Catching up with Yumi Mordre

From this morning’s Seattle Times, a look at 1984 Olympic alternate Yumi Mordre:

Athlete: Yumi Mordre, Franklin Pierce, Class of 1984

Sport: Gymnastics

Rewind: Member of U.S. teams at 1983 World Championships and Pan American Games, where she won a gold medal on floor exercise and silver in all-around. Ninth at 1984 Olympic Trials and named first alternate to U.S. Olympic team.

After high school: Although courted by bigger gymnastics programs, Mordre went to Washington to be close to her family.

“I’d been away so much,” she said. “I wanted my parents to be able to see my home competitions. They really hadn’t seen much of my gymnastics career, because they’d spent all the money to fly me around.”

Mordre won NCAA titles on vault and balance beam in 1987, with nine Pac-10 titles and seven first-team All-American honors.

After athletics: Earned master’s in business from UW in 1991. Sales representative for IBM and StairMaster before becoming project manager at McCaw Cellular, which was later purchased by AT&T.

Personal: Mordre, 41, lives on Vashon Island with husband, Jason, a software architect, and son, Erik, 4.

Fast forward: Since 2004, Mordre has devoted herself to a new routine — managing her household as a stay-at-home mom.

Nearly 20 years since her last gymnastics competition, Mordre said the sport’s lessons about dedication, self-discipline and never giving up have stayed with her.

“All these things apply as you grow up,” she said. “They’re great tools for life later on.”

Mordre watches the Olympics on television and occasionally attends UW meets, but her involvement with the sport since retiring has been limited.

Erik, however, is changing that.

“My son enjoys tumbling classes, so now I’m back in the gym from a different vantage point,” she said.

Mordre had all the success that the USA’s “Bubble Girls” are enjoying today — she just had it 25 years ago. Her accolades are similar to someone like Ivana Hong’s: first with the team at the 1983 Pan American Games, 1983 World Championships team member, and then ninth place at the Olympic Trials.

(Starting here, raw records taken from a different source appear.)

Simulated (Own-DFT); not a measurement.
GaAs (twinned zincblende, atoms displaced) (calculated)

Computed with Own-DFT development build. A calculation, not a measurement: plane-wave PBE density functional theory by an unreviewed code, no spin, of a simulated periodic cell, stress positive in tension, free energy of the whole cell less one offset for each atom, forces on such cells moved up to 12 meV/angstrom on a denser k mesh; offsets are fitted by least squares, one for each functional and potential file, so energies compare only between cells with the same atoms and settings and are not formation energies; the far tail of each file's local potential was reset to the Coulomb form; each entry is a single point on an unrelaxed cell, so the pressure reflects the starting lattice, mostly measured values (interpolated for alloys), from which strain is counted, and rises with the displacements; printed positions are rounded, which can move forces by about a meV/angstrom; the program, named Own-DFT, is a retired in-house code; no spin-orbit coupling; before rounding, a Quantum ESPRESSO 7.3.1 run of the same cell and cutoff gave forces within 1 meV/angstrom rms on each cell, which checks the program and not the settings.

Mordre said she was disappointed by not making the Olympic team (worse, as first alternate, she was training with the team in Los Angeles that summer of 1984. When it moved into the Olympic Village, she flew back home to Seattle.) But she got over it, realizing that gymnastics didn’t have to be the be all and end all of her life.

A good example for all those on the bubble right now in the U.S., but then again, we seem to be done with the days of uber-dramatic fluff pieces where it seemed like making an Olympic team was essential to a person’s survival.